Note your query as written does what you experienced; it shows all Transactions whether they have a merchant or not (FROM Transactions LEFT JOIN Merchants)
As I just noticed, your data is not normalized. You've got extra merchants in the transaction table that aren't accounted for in your merchants table. This will cause you lots of trouble.
You should find out what is doing this and prevent it, the best way is to remove the Merchant_Name column from your Transactions table altogether. If you have no control over the table designs, you should talk to someone who does :-P. Barring that, try:
SELECT Merchant_Name, sum(transaction_amount) as `Transaction Amount`,
count(*) as `No. Of Transactions`
FROM
(
SELECT Merchant_Name, Merchant_Number
FROM Merchants
UNION
SELECT Merchant_Name, Merchant_Number
FROM Transactions
) Real_Merchants
LEFT JOIN Transactions using (MERCHANT_NUMBER)
group by Merchant_Name
You almost had it, just swap Merchants and Transaction:
SELECT Merchant_Name, SUM(transaction_amount) AS 'Transaction Amount',
COUNT(*) AS 'No. Of Transactions'
FROM Merchants
LEFT JOIN Transactions using (MERCHANT_NUMBER)
GROUP BY Merchant_Name
When you want all the rows from a particular table in a LEFT JOIN you need to name that table first.
so FROM merchants LEFT JOIN transactions will give you what you want.

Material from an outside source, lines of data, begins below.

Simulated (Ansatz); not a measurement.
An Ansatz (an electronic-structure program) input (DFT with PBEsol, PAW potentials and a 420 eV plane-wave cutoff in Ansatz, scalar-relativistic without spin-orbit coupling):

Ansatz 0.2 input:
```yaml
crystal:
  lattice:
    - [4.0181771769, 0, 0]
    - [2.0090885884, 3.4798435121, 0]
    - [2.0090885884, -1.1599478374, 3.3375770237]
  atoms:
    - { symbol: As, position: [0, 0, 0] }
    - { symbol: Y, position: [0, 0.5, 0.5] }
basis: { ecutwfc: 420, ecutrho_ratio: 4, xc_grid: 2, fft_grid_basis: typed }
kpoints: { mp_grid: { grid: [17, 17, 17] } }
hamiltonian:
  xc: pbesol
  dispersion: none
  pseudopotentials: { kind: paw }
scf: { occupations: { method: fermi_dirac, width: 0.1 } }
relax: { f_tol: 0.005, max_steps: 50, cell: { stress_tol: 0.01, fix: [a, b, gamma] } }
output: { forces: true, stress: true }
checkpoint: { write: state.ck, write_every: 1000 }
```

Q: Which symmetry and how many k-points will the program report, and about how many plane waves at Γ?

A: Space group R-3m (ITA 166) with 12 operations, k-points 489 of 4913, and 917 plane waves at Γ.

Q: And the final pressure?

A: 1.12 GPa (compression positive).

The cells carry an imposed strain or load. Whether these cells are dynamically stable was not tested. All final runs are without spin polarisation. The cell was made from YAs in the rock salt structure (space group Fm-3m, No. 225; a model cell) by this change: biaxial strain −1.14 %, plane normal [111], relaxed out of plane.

Change the order of your tables in the query - Merchants LEFT JOIN Transactions. Then, you will need to replace some NULL values with zeroes. Something like this:
SELECT Merchant_Name, ISNULL(SUM(transaction_amount), 0) AS 'Transaction Amount',
COUNT(*) AS 'No. Of Transactions'
FROM Merchants
LEFT JOIN Transactions using (MERCHANT_NUMBER)
GROUP BY Merchant_Name
You must normalize you database. Try this:
SELECT
MN.Merchant_Number,
MN.Merchant_Name,
ISNULL(SUM(T.Amount), 0) TransactionAmount,
COUNT(T.Merchant_Number) NoOfTransactions
FROM
(
SELECT Merchant_Number, Merchant_Name FROM Merchants
UNION
SELECT Merchant_Number, Merchant_Name FROM Transactions
) MN
LEFT JOIN Transactions T
ON MN.Merchant_Number = T.Merchant_Number
GROUP BY MN.Merchant_Number, MN.Merchant_Name
As DEFG does not appear in the left table ('Transactions') it will not appear in the result of the LEFT JOIN, which takes all the rows from the left table and finds them a match in the right. One option is to:
1. Switch between the tables and do Merchants LEFT JOIN Transactions.
2. Use COALESCE to handle the NULL values you're going to get for the right table (as you have no match for DEFG there), and replace it with 0.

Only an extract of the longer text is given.